Exploring the display-P3 color space
Sun, 11 Mar 2018 11:49:01 +0000

About display-P3

I recently found out that the iPhoneX supports a color space called display-P3, or DCI-P3. I read about it in Apple's Human Interface Guidelines, and I immediately started thinking of ways of generating examples to illustrate the difference between sRGB and P3, on a display that supports it. My Mac screen doesn't, but both my iPad and the iPhoneX do. I found a few interesting examples here: Wide Color Gamut examples.

Visualizing P3-sRGB

What I thought I could do is to generate samples that are in the P3 gamut, but out the sRGB gamut, i.e. the difference between P3 and sRGB, and perhaps generate a palette of P3-only colors, just to see how it looks. You can visualize the volume difference of the 2 color spaces easily with the ColorSync Utility on Mac. I've captured a couple of anim gifs, with both the XYZ and the L*a*b* axis. See below, where the bigger white volume is the P3 color space,

A simple approach to generate samples out of the sRGB gamut is by brute force: quantize the whole P3 color space in a few bins, and convert to sRGB without clamping. Colors with any channel with a value smaller than zero or greater than one will be out of gamut. If we start with a rough subdivision, e.g. 7 bits per color channel, or 128 bins per channel (128 * 128 * 128 ~= 2M voxels), we can then subdivide further each voxel (imagine an octree). Or we could compute the intersection planes and just look for points below, or above the plane (I tried that approach, but the code turned out to be too complicated; I decided to go for simplicity --but you can go back to that attempt if you explore the commits).

Computing the difference P3-sRGB

I've created a series of unit tests to test color conversions, so you can jump straight to the point. But I'll explain a bit about it here.

The first thing to read is about Color Management is OS X and iOS. In short, you can use use UIColor to easily create color instances in both sRGB and displayP3. But notice that those colors will have the gamma already applied to them. If you need linear values, or other color spaces like XYZ, you will need to use Core Graphics directly, the CGColor class.

The problem of those conversions, apart from how cumbersome is to do any simple operation with all those classes because of all the wrapping and unwrapping, is that the values are automatically clamped. I need unclamped values because I need to know if a value is outside the gamut. There might be a way to do that programmatically with those classes, but I couldn't find one. Anyway, I wanted to understand the color conversion in detail, so I implemented my own set of conversions, and I used the unit tests to compare with Apple's classes and the ColorSync Utility. All my conversions are in this file.

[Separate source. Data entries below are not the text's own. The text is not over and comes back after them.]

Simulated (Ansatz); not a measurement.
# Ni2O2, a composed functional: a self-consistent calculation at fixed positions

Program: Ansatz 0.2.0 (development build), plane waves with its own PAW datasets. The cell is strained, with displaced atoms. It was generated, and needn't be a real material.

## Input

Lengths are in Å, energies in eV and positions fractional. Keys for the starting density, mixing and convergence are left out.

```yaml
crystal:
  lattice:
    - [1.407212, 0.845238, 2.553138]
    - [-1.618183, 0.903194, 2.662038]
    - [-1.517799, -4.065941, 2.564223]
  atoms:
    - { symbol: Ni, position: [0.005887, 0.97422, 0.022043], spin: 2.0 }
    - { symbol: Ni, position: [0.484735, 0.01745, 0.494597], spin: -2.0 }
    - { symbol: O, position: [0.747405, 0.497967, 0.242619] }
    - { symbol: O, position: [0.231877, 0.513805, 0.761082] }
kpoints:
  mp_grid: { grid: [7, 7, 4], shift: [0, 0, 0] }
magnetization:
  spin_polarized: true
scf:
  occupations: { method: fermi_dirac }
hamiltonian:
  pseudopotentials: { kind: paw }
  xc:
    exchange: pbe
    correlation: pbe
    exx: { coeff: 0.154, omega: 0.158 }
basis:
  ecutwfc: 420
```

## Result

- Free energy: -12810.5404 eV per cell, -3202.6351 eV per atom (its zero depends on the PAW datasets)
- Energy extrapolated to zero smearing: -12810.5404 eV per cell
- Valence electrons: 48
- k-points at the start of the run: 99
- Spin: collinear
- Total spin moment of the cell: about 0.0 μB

In BruceLindbloom.com you can find the formulas to convert from an RGB color space to XYZ, and viceversa. You will need a series of primaries, that you can also find in that page for sRGB. The sRGB color primaries adapted to a D50 white point are these,

public static let sRGB = RGBColorSpace(
        // primaries adapted to D50
        red: CiexyY(x: 0.648431, y: 0.330856, Y: 0.222491),
        green: CiexyY(x: 0.321152, y: 0.597871, Y: 0.716888),
        blue: CiexyY(x: 0.155886, y: 0.066044, Y: 0.060621),
        white: .D50)

Note that the white point is D50, not D65 as I wrongly assumed at the beginning... It took my a while to realize that I was wrong, until I started creating unit tests... Although I couldn't find any mention to D50 in the CGColor documentation, you can verify the white point of the sRGB color profile with the ColorSync Utility.

The problem was finding the primaries for displayP3. The DCI-P3 page in Wikipedia, and in this article, say these are the values (assuming Y=1),

public static let dciP3 = RGBColorSpace(
        red: CiexyY(x: 0.680, y: 0.320),
        green: CiexyY(x: 0.265, y: 0.690),
        blue: CiexyY(x: 0.150, y: 0.060),
        white: .D65)

If I use those, the RGB to XYZ conversion matrix (column-major) results in,

    0.486569  0.265673   0.198187
    0.228973  0.691752   0.0792749
    0.0       0.0451143  1.04379

But checking the primaries in the "Display P3.icc" profile results in,

    0.5151  0.292   0.1571
    0.2412  0.6922  0.0666
   -0.0011  0.0419  0.7841

So I went for those, representing the primaries directly in XYZ color space, instead of xyY.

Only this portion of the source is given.